KIsSME — using artificial intelligence to recognize critical traffic situations

In the joint project KIsSME, Bosch Research developed a software prototype for test drives with highly automated vehicles. With the help of artificial intelligence, critical traffic situations are distinguished from non-critical ones, recognized, stored and analyzed. This process increases the information density for the development and testing of automated driving functions and significantly reduces the volume of data required.

The Bosch team from the funding project stands in front of the EVA shuttle, a Bosch demonstrator from "KIsSME".

Brake, accelerate, look over their shoulder — experienced drivers seem to steer their vehicles through traffic without a second thought. Their experience helps them to make the right and safe decision, even in unfamiliar or critical situations. Abrupt braking of the vehicle in front, overtaking a truck on the highway or a traffic light that suddenly turns yellow: The human brain processes the situation in fractions of a second, evaluates it and prompts the hands and feet to make appropriate maneuvers.
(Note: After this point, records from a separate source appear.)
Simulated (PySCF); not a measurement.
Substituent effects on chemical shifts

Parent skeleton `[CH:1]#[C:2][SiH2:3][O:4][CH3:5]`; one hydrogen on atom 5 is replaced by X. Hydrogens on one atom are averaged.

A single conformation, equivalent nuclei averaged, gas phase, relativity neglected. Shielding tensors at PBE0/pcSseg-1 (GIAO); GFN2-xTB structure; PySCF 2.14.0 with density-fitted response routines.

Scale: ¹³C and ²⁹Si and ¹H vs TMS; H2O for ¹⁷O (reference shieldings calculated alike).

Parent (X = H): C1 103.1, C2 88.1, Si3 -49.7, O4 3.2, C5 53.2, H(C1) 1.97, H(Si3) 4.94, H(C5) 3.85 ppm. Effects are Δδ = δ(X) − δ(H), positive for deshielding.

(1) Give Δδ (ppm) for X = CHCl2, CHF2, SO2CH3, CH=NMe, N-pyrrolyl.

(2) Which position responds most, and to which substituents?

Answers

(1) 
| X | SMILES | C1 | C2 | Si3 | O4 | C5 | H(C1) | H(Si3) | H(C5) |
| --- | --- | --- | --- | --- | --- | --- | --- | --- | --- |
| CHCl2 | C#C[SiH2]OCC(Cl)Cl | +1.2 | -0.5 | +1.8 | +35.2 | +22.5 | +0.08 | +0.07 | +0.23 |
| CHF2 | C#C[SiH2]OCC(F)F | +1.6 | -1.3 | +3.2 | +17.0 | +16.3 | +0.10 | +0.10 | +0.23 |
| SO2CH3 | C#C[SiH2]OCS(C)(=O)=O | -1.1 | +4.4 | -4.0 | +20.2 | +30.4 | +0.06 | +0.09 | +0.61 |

Already, assistance systems support people in such situations and make driving safer, more efficient and more comfortable. In the partially and fully automated driving of the future, this will happen to an even greater extent. In the distant future, vehicles will transport people and goods from A to B completely autonomously and make reliable and safe decisions in real time. But we are not there yet. Many systems and solutions need to be developed and tested on the path to this goal.

During test drives for environmental detection, sensors, not people, record all the information generated in traffic. They keep an eye on the surroundings as well as the condition of the automated vehicle. Huge amounts of data of several gigabytes per second are generated, unfiltered. Processing, storing and analyzing this information is immensely cost-intensive, time-consuming and hardly or not at all manageable with conventional methods. In addition, this is often not very efficient for test drives, because every test drive is carried out under a certain premise: For example, the automated system can be tested at a junction, in moving traffic or in coordination with other vehicles. Each situation requires a different focus of environmental detection.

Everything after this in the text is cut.